Miners' Lawyer Pushes for MSHA Silica Rule During House Hearing
May 21, 2026 - An attorney who represents workers is challenging lawmakers to urge the Mine Safety and Health Administration to restore its final rule on miner exposure to respirable crystalline silica.
West Virginia-based attorney Sam Petsonk testified during a May 8 House Education and Workforce Committee field hearing at Vincennes University on the future of mining.
Petsonk called the rule a “long-overdue matter,” adding that “we have instituted a breathable silica limit for every other major category of American workers – except for the miners who face the most extreme exposures.”
Multiple studies show that cases of coal workers’ pneumoconiosis, or black lung – a deadly condition caused by exposure to respirable coal mine dust – are on the rise.

West Virginia-based attorney Sam Petsonk testified May 8 during a House Education and Workforce Committee field hearing at Vincennes University on the future of mining.
Photo: House Education and Workforce Committee
MSHA published a final rule in April 2024 that reduced its permissible exposure limit for respirable crystalline silica to 50 micrograms per cubic meter of air over a time-weighted 8-hour shift. The new PEL is half the previous limit and matches the one OSHA established in 2016.
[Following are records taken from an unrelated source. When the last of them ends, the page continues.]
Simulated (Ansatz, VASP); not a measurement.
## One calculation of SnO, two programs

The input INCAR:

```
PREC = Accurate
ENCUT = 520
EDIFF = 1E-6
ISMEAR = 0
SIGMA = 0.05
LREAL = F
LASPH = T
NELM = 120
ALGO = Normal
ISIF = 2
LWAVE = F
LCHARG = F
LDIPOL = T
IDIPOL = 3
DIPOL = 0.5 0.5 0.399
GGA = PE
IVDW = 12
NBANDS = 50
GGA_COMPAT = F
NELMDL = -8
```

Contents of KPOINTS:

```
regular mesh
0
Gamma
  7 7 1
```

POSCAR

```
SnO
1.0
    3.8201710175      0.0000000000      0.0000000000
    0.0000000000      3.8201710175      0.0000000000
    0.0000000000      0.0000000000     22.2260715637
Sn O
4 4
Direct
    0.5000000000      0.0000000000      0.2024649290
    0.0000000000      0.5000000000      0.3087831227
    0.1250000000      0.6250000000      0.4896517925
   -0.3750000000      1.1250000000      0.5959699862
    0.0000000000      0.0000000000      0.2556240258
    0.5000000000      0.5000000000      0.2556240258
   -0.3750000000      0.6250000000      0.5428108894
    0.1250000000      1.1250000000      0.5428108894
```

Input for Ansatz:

Enforcement of the rule, however, is delayed because of a lawsuit in the 8th U.S. Circuit Court of Appeals. In April, MSHA said it has delayed “indefinitely” the compliance deadline for metal and nonmetal miners after previously doing so for coal miners.
Five months earlier, the agency announced that it would “engage in limited rulemaking to reconsider” parts of the final rule.
On May 7, the Department of Labor sent to the White House Office of Management and Budget an information collection request on a revised silica proposed rule. Comments are due June 8.
In his opening statement, Rep. Tim Walberg (R-MI), who chairs the committee, discussed a July letter he and fellow House Republicans sent to MSHA calling on the agency to revise what the group called “overly burdensome” rulemaking.
“The mining industry depends on small and mid-sized operators, and several provisions in this final rule placed costly obligations on these businesses, which would likely cause them to close their doors,” Walberg said.
Petsonk addressed those remarks in his testimony.
“This is an urgent issue, and I respect the concerns about the industry and small operators very much,” he testified, “but my purpose here today is to say that the agency that is supposed to protect America’s miners has abandoned them in court.”
Petsonk contended that MSHA could have defended the rule amid the lawsuit and asked the appellate court to still “allow the rule to come into force to protect the most vulnerable” workers while working on revisions.
“This committee has an important opportunity to send a message to MSHA that you can protect miners, and you have a duty to do so under the [Mine Safety and Health Act of 1977],” Petsonk testified.
Walberg cited MSHA’s April announcement that the all-injury rate for the mining sector in 2025 was at a record low (1.74 per 200,000 hours worked).
“While there has been outstanding progress in keeping our workers safe, there is still more work to do,” he said.